Thank you for visiting my site for the first time. At my age this is a strange new experience.
I’ve been asked many times about my writing such as “What style do you use?” or “Where do you get your ideas?” I would have to say that my style is free flowing. When I have an idea for a story it lingers in the back of my mind until I have to put it on paper. At that point, I have little control over what results. It flows through my fingers to the computer screen. Most of the time I can’t tell you what the next word is going to be.
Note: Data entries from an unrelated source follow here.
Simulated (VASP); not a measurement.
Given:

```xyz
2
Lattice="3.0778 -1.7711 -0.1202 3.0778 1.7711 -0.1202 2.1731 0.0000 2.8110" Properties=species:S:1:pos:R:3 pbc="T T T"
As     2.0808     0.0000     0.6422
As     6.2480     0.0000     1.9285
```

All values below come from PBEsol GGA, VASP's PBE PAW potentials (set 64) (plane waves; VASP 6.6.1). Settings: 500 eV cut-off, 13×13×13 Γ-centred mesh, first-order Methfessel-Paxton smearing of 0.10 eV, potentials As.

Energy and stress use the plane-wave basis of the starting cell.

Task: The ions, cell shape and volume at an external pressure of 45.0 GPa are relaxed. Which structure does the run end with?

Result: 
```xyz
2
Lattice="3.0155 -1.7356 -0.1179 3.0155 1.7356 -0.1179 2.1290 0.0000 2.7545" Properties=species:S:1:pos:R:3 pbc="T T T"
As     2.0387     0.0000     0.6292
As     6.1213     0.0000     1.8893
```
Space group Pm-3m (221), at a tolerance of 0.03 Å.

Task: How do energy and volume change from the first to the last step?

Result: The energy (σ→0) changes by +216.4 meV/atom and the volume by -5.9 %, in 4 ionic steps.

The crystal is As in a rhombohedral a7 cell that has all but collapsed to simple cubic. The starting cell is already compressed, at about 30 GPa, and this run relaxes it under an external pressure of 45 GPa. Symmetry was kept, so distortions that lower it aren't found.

The ideas for my stories develop from so many places. I have a wide background in technology that I use for my science fiction. The Hunter Owl was originally written in 1988. I had contact with the scientist working on the Rail Gun project and I combined that with the cover of the 1988 spring edition of the Edmund Scientific catalog. The original concept was to explain technologically how we progressed from the space shuttle to faster-than-light (FTL) space travel. When I started to type, the words poured out so fast I had eight pages without a single paragraph break.
My children’s stories seem to flow the same way. I have nine grandchildren and I wanted to give them something special for Christmas. I sat down at my keyboard and three hours later I had written “Akabish’s First Christmas.” By the end of the following January I felt the urge to create another adventure about this amazing little spider. I wrote “Akabish’s Long Journey” in a little over four hours. I found writing both books to be emotionally draining because of the profound spiritual impact I felt when composing each story.
I’ve written a third children’s story based on my distant family’s history. It’s entitled “Wewes, The Pilgrims and the First Thanksgiving.” The idea grew from the researching of my eleventh great-grandfather, William Bradford and his writings.
I am also very proud to have had three of my short stories selected for three of the Proud To Be anthologies, a collection of works in several genres submitted by veterans from World War II to the present.
I had no idea my next book, Bo Henry at Three Forks (soon to be published by Savant Books and Publications, Honolulu, Hawaii) was going to be a western. As Bo’s story revealed itself to me, I discovered that his siblings and other family members were inspired by my uncles, aunts and their histories. Bo Henry’s sense of justice, fairness and integrity reflects the values of the twelve Bradford siblings including my father as well as my mother.
Several farmers, a blacksmith and three peace officers in my heritage became aspects of characters in the first Bo Henry novel. Throughout the story, Bo must make decisions that will change his life and those of people he encounters. His relationship with his family and guidance from Judge Roads provide the moral framework for his interactions with other characters, whether they are honest or breaking the law.